‘The World’s Greatest Drummer is Louis Bellson’

My Uncle Bob on the far left. Scott K Fish on far right.

My Uncle Bob on the far left. Scott K Fish on far right.

SKF NOTE: My Uncle Bob, older brother Craig, and I are standing in the dirt driveway at Charles R. Fish Nurseries, 39 School Street, Auburn, Massachusetts. I’m maybe 10 years old. Craig is one-and-a-half years older. The sun is shining on everything, including the chrome and blue sparkle Ludwig snare drum Uncle Bob is holding in his hands. Bob tells us he paid $75.00 for the drum.

He then asks Craig and I, “Do you know who’s the world’s greatest drummer?”

I say nothing. I have no idea.

Craig offers, “Gene Krupa?”

“No,” says Uncle Bob, “The world’s greatest drummer is Louis Bellson.”

ludwig_snareIt’s curious how Louis Bellson appears at key places throughout my life. In the early 1970’s, while living in Davenport, Iowa, I found out Louis grew up right across the Mississippi River in Moline, Illinois. Local musicians and jazz lovers talked of hearing Louis in clubs when Moline was a happening place.

Louis’s name would also often prompt the same people to rave about another Illinois drummer, Gaetan Caviola. Some said Gaetan was a better drummer than Louis. I never saw Mr. Caviola play. I only heard him on two albums: “The Sotos Brothers Quartet – On Stage“, and also, “Introducing Sue Childs.”

I saw Louis play once in Illinois. I stood to his right so I could watch his feet and hands. He was, of course, great.

In another blog post I write about an embarrasing teachable moment of sitting in at a Davenport jam session and stepping all over the group leader — on a drumset custom made by Bob Grauso for Louis Bellson.

Then there was my correspondence with Louis, and his consenting to be a part of the “Who Reads Modern Drummer?” ad series.

The first time I remember hearing Louis was on his “Concerto for Drums” album. This was before hearing his more famous “Skin Deep” with Duke Ellington. Louis introduces his “jingle sticks” – a set of tambourine cymbals attached to drumsticks – on “Concerto.” And his calfskin head drums sound wonderful. It’s a great solo. Especially impressive to an up-and-coming drummer.

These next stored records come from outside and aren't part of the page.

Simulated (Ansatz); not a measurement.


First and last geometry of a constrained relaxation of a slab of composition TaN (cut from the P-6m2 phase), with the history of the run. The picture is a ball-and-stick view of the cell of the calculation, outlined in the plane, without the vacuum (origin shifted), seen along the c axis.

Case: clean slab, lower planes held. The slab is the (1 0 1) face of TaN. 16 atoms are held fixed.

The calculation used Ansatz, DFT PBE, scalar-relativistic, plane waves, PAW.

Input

Once in conversation with Joe Morello, Joe was wishing Louis’s playing was more spontaneous, less pre-planned. Joe and Louis were friends and, in my conversation with Joe, Joe was not being unkind about Louis. We were simply having a candid talk about drummers. My impression was Joe couldn’t understand why Louis, with his drumming ability, wasn’t playing more spontaneous. As if Joe was looking at the math equation 2 + 2 = 5, knowing it should be 2 + 2 = 4.

As I listened, and still listen, to Bellson, I understand Morello’s point. And I have seen times when Louis seems to let loose. His performance here on The Tonight Show with Buddy Rich is one example. I can’t help laughing whenever I watch it.

Sometimes Louis’s playing is exactly what I need to hear. His measured, clean, supportive and swinging accompaniment; his solos in which, as with all great players, I hear familiar phrases. And everytime I hear Louis I recall my first, and perhaps greatest drumming influence, my Uncle Bob, standing on a sunny day holding his blue sparkle Ludwig snare drum telling me, “The world’s greatest drummer is Louis Bellson.”